Simona Halep fires coaches and will now go solo for future tournaments
Former World No. 1 Simona Halep has decided to fire her coaches Adrian Marcu and Daniel Dobre just days after her fourth-round exit at the 2022 Australian Open. She lost the game in three sets to Alize Cornet.
She joined hands with Romanians Adrian Marcu and Daniel Dobre last year after terminating a six-year long partnership with Australian coach Darren Cahill.
In an interview, the World No. 23 revealed that she will not be looking for another coach for the time being and wants to take sole responsibility for herself going forward.
“I confirm that I broke up with Mr. Marcu and Mr. Dobre, but I would not want to discuss why I chose that,” the World No. 23 said. “We didn’t argue. Nothing like that. We are and will remain friends. That’s how I felt it was better for me. I don’t have a coach and I’m not looking at the moment. It’s a period in which I want to take responsibility and develop as a person” Halep said.
“We didn’t argue. Nothing like that. We are and remain friends. That’s how I felt it was better for me. They know why I decided that, and that’s enough. [Via Treizecizero]
“I do not have a coach, I haven’t talked to any coach these days, and at the moment I don’t want to take a coach,” Halep said [via Treizecizero]
As a junior, Halep was coached by Ioan Stan in Constanta. She began working with Firicel Tomai in 2008. After five years, she switched coaches to Adrian Marcu, a former top 200 player. During this time, she also worked with Andrei Mlendea.
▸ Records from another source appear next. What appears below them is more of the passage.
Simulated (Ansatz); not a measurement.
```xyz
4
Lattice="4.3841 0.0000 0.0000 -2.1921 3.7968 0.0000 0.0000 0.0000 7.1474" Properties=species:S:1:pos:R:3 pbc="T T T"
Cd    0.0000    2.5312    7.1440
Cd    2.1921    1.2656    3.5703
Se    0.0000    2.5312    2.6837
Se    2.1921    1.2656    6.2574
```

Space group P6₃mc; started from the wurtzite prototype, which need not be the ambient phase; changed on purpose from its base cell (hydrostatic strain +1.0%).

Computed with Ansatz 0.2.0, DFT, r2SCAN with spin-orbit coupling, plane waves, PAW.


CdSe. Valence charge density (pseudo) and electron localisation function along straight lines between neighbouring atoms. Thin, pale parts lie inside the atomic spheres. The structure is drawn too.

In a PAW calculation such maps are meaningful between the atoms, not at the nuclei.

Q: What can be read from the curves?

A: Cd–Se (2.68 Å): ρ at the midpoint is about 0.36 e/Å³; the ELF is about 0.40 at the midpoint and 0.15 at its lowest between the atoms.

Despite having a breakthrough year with six titles in 2013, Halep left Marcu at the end of the season. She hired Wim Fissette, a former coach of Kim Clijsters, at the start of 2014. Fissette was the first coach she worked with who wasn’t Romanian. Under Fissette, Halep made her first Grand Slam final at the 2014 French Open.
She switched coaches at the end of the season to another Romanian coach, Victor Ionita, who was also a former top 200 player.
At the start of 2016, Halep began working with Darren Cahill, a former top 25 player from Australia. In three years with Cahill, Halep finished two seasons with the No. 1 ranking, reached three Grand Slam finals, and won her first Grand Slam title at the 2018 French Open.
Cahill left her team after the 2018 season to spend more time with his family. After beginning 2019 without a coach, Halep hired Romanian Daniel Dobre in March. Dobre had trained to be a coach under Gunther Bosch, the former coach of Boris Becker. With Dobre as her coach, Halep won her second Grand Slam title at 2019 Wimbledon.
Simona Halep will be back in action this month at the 2022 Dubai Duty-Free Tennis Championships, a WTA 500 event commencing on February 14. She will then travel to Doha, Qatar for a WTA 1000 tournament starting on February 20.
Having been sidelined last year due to injuries, the Romanian will be competing in the Middle East for the first time since 2020. She is a two-time champion in Dubai (2015, 2020) and lifted the trophy once in Doha in 2014 and will be looking to make it her third title this year.
She had been ranked world no.1 in singles twice between 2017 and 2019, for a total of 64 weeks, which ranks eleventh in the history of the WTA rankings. Halep was the year-end No. 1 in 2017 and 2018. From 2014 through 2021, she was ranked in the top 10 for 373 consecutive weeks, the eighth-longest streak in WTA history.
During this seven-year span, she finished each year ranked no lower than No. 4. She has won 23 WTA singles titles and has finished runner-up 18 times. Halep has won two Grand Slam singles titles at the 2018 French Open and the2019 Wimbledon Championships.
Simona Halep won her first title in 16 months at Melbourne saw her jump five places to 15th in the WTA rankings but the poor outing in Australia will push Halep to train harder before her next grand slam and all the match which come along the way.